Enron Corp. fired back at California yesterday, filing a lawsuit against a state Senate committee to block a subpoena for internal documents covering virtually its “entire western marketing and trading operations.” The suit against the Senate Select Committee to Investigate Price Manipulation of the Wholesale Energy Market was filed in the Superior Court of the State of California in Sacramento.

However, Enron told the court yesterday the documents requested are confidential and contain trade secrets, yet the committee “refused to agree to a protective order” that would shield the confidential documents from its competitors. Without responding to Enron’s objections, the committee “arbitrarily found” Enron in contempt on June 28. As a result, Enron seeks a declaration by the court that it need not produce the confidential information except under a protective order and that the committee has violated Enron’s rights of due process by its finding of contempt. Enron also seeks a declaration that the committee’s subpoena is invalid under California law because it involves trade secrets, seeks documents that are outside its jurisdiction and is not seeking information pertinent to its proper legislative function.

Enron told the court the “expansive subpoenas…sweep far past any conceivable legislative action. The sheer volume of the requested information would render it unusable by the Senate.”

Enron also seeks an injunction and protective order by the court that no contempt proceedings may be pursued nor considered valid until its objections are heard by an impartial hearing officer and its confidential documents are protected from unlawful disclosure.
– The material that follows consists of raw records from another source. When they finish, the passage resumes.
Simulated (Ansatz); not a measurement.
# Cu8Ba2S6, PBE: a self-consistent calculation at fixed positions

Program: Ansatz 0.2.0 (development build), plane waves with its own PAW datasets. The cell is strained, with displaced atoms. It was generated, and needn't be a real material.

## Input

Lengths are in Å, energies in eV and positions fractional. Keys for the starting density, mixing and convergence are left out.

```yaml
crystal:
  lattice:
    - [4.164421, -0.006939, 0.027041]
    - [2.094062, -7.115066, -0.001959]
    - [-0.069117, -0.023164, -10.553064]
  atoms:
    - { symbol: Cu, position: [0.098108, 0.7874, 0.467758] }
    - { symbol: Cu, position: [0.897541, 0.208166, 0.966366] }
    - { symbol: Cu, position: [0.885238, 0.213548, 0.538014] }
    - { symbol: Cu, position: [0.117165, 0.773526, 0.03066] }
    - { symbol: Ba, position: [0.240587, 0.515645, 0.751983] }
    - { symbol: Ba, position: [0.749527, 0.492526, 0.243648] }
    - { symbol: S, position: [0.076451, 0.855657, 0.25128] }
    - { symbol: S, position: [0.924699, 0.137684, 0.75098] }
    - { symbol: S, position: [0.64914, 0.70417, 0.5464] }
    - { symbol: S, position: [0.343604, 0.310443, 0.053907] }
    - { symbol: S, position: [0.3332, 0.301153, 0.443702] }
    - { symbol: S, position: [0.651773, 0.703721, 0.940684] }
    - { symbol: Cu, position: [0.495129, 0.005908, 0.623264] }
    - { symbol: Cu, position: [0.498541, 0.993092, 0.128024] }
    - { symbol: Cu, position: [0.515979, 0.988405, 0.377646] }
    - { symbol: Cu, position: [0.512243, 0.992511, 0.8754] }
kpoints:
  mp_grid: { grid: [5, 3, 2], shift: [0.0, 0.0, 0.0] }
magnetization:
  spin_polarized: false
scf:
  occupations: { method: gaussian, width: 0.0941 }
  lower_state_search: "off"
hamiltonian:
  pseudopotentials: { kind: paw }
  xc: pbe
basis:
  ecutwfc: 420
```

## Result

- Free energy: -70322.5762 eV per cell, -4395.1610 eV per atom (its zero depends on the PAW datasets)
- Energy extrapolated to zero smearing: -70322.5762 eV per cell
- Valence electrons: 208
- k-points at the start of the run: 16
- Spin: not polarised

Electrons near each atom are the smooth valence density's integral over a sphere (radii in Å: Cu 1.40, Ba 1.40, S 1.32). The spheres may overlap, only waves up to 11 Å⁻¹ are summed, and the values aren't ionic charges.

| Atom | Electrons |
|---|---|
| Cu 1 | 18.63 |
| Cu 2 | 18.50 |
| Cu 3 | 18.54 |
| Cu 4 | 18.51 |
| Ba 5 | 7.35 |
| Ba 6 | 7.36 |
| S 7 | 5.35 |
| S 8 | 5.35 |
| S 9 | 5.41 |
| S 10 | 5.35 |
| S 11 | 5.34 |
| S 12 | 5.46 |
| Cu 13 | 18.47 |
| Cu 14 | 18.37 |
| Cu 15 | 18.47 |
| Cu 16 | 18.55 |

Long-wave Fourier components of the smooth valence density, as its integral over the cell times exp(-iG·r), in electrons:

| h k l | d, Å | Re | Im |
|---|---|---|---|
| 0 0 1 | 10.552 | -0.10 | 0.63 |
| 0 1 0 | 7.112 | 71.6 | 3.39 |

The committee yesterday voted 6-0 to move against the Houston-based energy giant after an angry hearing in which Enron representatives repeatedly questioned the committee’s authority. If passed by the full Senate, the contempt citation would be the first imposed by California’s Senate since 1929. While deciding to move against Enron, the committee voted to terminate contempt proceedings against generator Mirant Corp., saying that company was now cooperating with its investigation.

In a letter sent to Committee Chairman Sen. Joseph L. Dunn yesterday, Enron’s Executive Vice President Steven J. Kean informed the committee of the lawsuit and said Enron would not provide all the documents requested because they go beyond the committee’s jurisdiction. He said the impartial neutral court would determine Enron’s rights and obligations under the Select Committee’s subpoena. Enron, meanwhile, will make some documents available to the committee, but only non-confidential documents “where Enron has no objection to their production,” he said.

Kean also told Dunn Enron is “equally, if not more, concerned about the tone and direction of the committee’s discovery requests…It is exceedingly difficult to discern whether the committee’s actions are designed to uncover the facts…or create a convenient political scapegoat to shoulder the blame for California’s policy mistakes and changes in market fundamentals.”

Kean noted that the committee has singled out Enron for scrutiny when the company represents only 0.4% ($39 million) of the $8.9 billion in overcharges estimated by the California ISO. Furthermore, under the assumption that refunds would be owed to power buyers during the time period in question, Enron likely would end up a net recipient of refunds because it is mainly a buyer in the California market — the company only holds a small amount of wind power and its production is under long-term contracts, Kean added. Enron strongly disagrees with the ISO’s calculations because they are “mired in numerous faulty assumptions and ‘what if’ calculations that either ignore or distort the facts,” he said, noting the a FERC administrative law judge also agreed the ISO’s methodology is flawed. “In addition there is no legal basis for any refunds in the absence of specific fact-based findings by the Federal Energy Regulatory Commission of unlawful exercise of market power.”

Furthermore, said Kean, Enron fails to understand why it has been singled out when by the ISO’s own calculations the aggregate overcharges attributed to municipal generators and other non-jurisdictional generators and marketers are “more than 100 times greater than those allegedly attributable to Enron,” yet those entities have been excluded from the investigation.

Kean said told Dunn it was California’s own policy failures and “flawed deregulation scheme” that caused the wholesale power market distortions. “California’s financial crisis was created by and has been extended by a series of policy missteps and political miscalculations. And California policy makers have prolonged the problem by focusing on blame and demonizing ‘out-of-state generators’ and other suppliers rather than addressing the structural problems afflicting California’s electricity market. This blame-game approach has diverted scarce time and resources away from real fact-finding and problem solving and has cost California consumers billions of dollars as a result.”

He said the investigation should have focused on why the state’s three utilities rejected power sales offers at fixed long-term rates from Enron and other suppliers last summer. “The savings for citizens in San Diego from Enron’s offer alone would have been more than $1 billion.”

California claims energy generators and traders overcharged the state by $8.9 billion. Talks ordered by the Federal Energy Regulatory Commission to settle those allegations broke down earlier this week without an agreement. Energy generators and traders had offered California $716 million in refunds. FERC Administrative Law Judge Curtis Wagner said after the talks failed that he did not think a settlement would exceed $1 billion, and he asked federal regulators to determine appropriate refunds, if any.

Meanwhile, California Gov. Gray Davis said that if the state isn’t awarded the full $8.9 billion in refunds, it would file suit against the energy companies.